Доброе Утро, or Good Morning, is the breakfast show from Channel One, the leading public broadcaster in the Russian Federation. It is transmitted each day from the channel’s headquarters at Ostakino in Moscow.

The challenge for the producers of the show is that Russia is such a vast country that it embraces many time zones: there is a ten-hour time difference between the far eastern and far western limits of the country. For a studio in Moscow, that means breakfast time starts the previous evening: the show starts at 05.00, but to be on the air at that time in Vladivostok means playing the opening titles at 20.00 the previous evening in the capital.

In fact, the programme is transmitted four times, with some time zones watching an hour earlier or an hour later. This gives the producers a chance to correct any errors and update content for the later retransmissions. So the challenge for the studio is more than simply a store and replay workflow.

Channel One has been using Cinegy technology for more than 20 years. The first application was as an intelligent archive system, replacing a tape library. The benefits of Cinegy were well established, and across all departments Channel One now has 90 workspace licences, including automation access points as well as human operators.

As is typical for live magazine programmes, Good Morning has a very fluid structure, and most days the live broadcast starts without a completed running order. The director and editor continue to make changes as the broadcast proceeds, and of course the retransmissions can reflect updates and corrections.

The production platform has to be extremely agile, which is why Channel One decided to move to an integrated environment based on Cinegy storage and processing. While the new system benefits from some of the integrated Cinegy tools – Cinegy Newsroom, for example, is widely used for fast editing – it was important to retain other established parts of the workflow like production switching, craft editing and so on.

In 2021 Cinegy and Channel One worked with local systems integrator DNK to completely refresh the solution, and implement the latest 64-bit tools. This brought other changes to the integration, which in turn had impacts on the users and the workflow, so this was a major project.

Adding to the challenge is that, for a show that broadcasts six days a week with a long time between the start of the day’s rehearsal and the end of the last transmission, the window in which a new system could be rolled out is very tight. In fact it was 29 hours, between the end of the fifth transmission at 10.00 on Saturday, and the start of preparations for Monday’s show, at 15.00 on Sunday.
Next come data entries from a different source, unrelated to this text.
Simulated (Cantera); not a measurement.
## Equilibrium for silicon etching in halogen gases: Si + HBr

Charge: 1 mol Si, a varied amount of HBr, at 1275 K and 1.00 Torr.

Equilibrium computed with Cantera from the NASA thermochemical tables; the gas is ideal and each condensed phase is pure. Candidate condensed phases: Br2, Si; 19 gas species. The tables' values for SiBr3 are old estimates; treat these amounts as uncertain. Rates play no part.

As reassuring staff that the new technology and processes would slot in seamlessly, and to get familiar with the new user interfaces, DNK built a system on a test bench. This allowed staff to rehearse, as well as ensuring engineers were completely happy with the functionality and stability of the system.

In particular, there had been many changes in Cinegy Air to the latest version, and given that this controls the station output it was vital that everyone was completely comfortable. According to Roman Olegovich Begenev of the technical support department, “it’s good that everything works without problems because, to be honest, we have been setting up [Cinegy] Air and Capture ourselves for so long we have forgotten the nuances a little.”

Support for i-frame only codecs was important to Channel One, because it makes it easier to support attached edit workstations. Distribution and return feeds use the Cinegy Daniel codec, which delivers quality, low latency and convenience. Also valued is Cinegy’s backward compatibility: sources in regular use include cameras connected over Firewire.

To ensure high reliability, the installation duplicates the servers in two pairs. Either can be master or backup, and in practice they routinely switch between the two.

Ilyas Dzhafarovich Kuliyev, lead systems engineer of the technical support department, praised the system by saying that, while in the old days not a week went by when he did not get an emergency call, this does not happen with the new network. “This is what can be assessed as a qualitative change,” he said. “I’m forgetting what night phone calls are.”

Begenev added “The database transfer went without any problems at all. We jumped pretty significantly between versions, but it went without any pain for us. It was a challenge for DNK and for Cinegy, and they successfully coped with it.”